That result seems right if fundamental liberal principles are accepted. If the justification for property, family and nation is that they promote liberty and equality, why not criticize them by the standard of liberty and equality? And since they are sure to fall short of that standard in many ways, why not change them or replace them by something else? Such criticism makes the liberal conception of ordered liberty ever more abstract. In the end liberty becomes liberty to do anything at all and equality becomes equal status and equal ability to get what one wants, ideally subject in each case only to limitations that are neutral among persons, goals and ways of life.

It does not seem an objection to the foregoing to say, as Gottfried does, that forms of liberalism have differed greatly, that liberals have had various goals and motives, or that their views have often been mixed with Christianity, concern to avoid radical excesses, or a desire to protect social and religious traditions against tyranny. It is not those things that made liberals liberal but their allegiance to liberty and equality and their consequent refusal clearly to subordinate liberty and equality to any particular substantive good. My concern is to explore the effects of that refusal.

If contemporary liberalism is simply unprincipled the claim that it is the natural result of basic liberal principle falls apart. Much of what I have written on the topic is therefore devoted to showing how even in its oddities liberalism today follows a clear internal logic based on an ever more abstract and comprehensive understanding of the demands of liberty and equality. While Gottfried finds much of my account of contemporary liberalism “remarkably cogent,” he objects that changes in the liberal party line reflect not the working out of some inner logic in varying situations but only the ability of those in charge to “jerk around their subjects,” who suffer from a “servile disposition.” A problem with the objection is that it makes it hard to understand how those in charge—bureaucrats, judges, journalists, party leaders, academics—know what changes in party line to enforce. In the absence of a liberal Central Committee to settle disputed issues, the very existence and moral force of PC evidence an internal logic that is understood and accepted by a variety of somewhat autonomous elites.
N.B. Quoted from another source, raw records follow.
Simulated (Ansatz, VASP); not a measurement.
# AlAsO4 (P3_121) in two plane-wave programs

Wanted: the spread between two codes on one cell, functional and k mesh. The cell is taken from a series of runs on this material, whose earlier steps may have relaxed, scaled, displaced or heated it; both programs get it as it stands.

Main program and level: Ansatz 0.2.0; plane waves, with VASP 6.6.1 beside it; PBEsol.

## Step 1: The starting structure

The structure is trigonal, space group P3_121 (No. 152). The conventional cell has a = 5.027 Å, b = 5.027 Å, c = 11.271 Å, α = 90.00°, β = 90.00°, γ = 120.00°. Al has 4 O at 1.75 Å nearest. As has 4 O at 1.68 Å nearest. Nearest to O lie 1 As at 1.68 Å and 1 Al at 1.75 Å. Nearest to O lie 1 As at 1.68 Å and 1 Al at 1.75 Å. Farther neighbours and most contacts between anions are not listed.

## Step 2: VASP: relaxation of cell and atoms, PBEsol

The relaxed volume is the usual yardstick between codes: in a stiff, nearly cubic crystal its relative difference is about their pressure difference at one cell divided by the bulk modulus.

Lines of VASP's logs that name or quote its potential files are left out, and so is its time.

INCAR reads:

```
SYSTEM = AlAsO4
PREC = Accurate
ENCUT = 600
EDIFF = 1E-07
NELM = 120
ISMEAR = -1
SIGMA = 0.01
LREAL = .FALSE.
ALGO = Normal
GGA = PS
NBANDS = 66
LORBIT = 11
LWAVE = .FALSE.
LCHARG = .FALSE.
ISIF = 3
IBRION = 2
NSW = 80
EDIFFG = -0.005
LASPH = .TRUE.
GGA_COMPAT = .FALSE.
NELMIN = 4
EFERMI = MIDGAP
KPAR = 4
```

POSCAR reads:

Gottfried points out that some supporters of the managerial liberal state rhetorically oppose rationality and liberty. Even so, they continue to cooperate on the basis of contemporary liberal conceptions of those things. An academic may say he opposes rationality and liberty because of philosophical qualms, or to save himself the trouble of presenting arguments and evidence in favor of what he is convinced is morally and socially necessary. It is not clear, however, how he can expect others to be convinced of the same necessity unless he expects them to accept liberal principles and their logical consequences. To speak and act cooperatively is implicitly to accept rationality, and “liberty” in the contemporary liberal sense of the ability to get what one wants is now more highly valued than ever. The practical effect of skepticism about reason and objectivity in an interdependent society is in fact to strengthen liberalism. Liberalism claims to make cooperation possible while minimizing substantive common commitments. It is therefore attractive to those who have no hope of agreement on substantive issues because they have given up on rational discourse. Rhetorical denial of rational discourse has the benefit of making liberal hegemony impossible to contest, since liberal principles are still implicitly understood and accepted by those who matter. In any event, appeals to reason and liberty continue to pervade much liberal practice. Assertedly pro-liberty groups like the ACLU and Amnesty International maintain their influence, their stated purposes, and their commitment to managerial liberalism, and judges and bureaucrats continue to claim that their decisions follow rationally from principles of liberty and equality.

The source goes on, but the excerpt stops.